At a picnic, a Styrofoam cup contains lemonade and ice at 0 degree C. The thickness of the cup is 2.0*10^-3m, and the area is 0.016 m^2. The temperature at the outside surface of the cup is 35 degree C. The latent heat of fusion for ice is 3.35*1065 J/kg. What mass of ice melts in one hour?

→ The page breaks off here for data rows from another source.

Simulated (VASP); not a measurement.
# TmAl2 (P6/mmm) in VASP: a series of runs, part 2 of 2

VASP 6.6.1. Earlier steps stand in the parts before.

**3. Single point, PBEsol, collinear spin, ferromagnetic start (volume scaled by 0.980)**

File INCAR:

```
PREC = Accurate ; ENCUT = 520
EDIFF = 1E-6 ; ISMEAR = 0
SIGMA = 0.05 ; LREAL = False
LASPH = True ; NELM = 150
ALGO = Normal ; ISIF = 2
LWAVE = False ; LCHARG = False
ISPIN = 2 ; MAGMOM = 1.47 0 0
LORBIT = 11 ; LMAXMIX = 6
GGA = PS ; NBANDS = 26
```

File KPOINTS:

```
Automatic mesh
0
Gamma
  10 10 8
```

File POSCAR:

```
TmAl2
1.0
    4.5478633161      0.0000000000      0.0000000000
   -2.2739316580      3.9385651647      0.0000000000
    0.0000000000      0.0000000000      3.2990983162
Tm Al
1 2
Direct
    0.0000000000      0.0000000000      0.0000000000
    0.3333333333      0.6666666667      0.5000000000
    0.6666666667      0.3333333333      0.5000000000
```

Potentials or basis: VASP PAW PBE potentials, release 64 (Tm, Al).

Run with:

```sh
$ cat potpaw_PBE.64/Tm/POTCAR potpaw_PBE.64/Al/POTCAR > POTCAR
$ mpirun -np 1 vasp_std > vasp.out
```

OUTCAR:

You need the heat transfer coefficient of styrofoam. It is about .01 watts meters/deg

call area of foam A = .016 m^2
call temperature difference across styrofoam = 35 - 0 = 35 deg C
call thickness of foam t = 2*10^-3 m
then heat gained through foam = (k A/t)((35-0)
heat gain rate watts = (.01*.016/.002)(35)

That watts * time in seconds = Joules
so that times 3600 = Joules gained to melt ice in one hour. Now kg melted = Joules gained/ heat of fusion in Joules/ kilogram

By the way, I think heat of fusion is about 3.33 * 10^5 Joules/kg. You have a typo.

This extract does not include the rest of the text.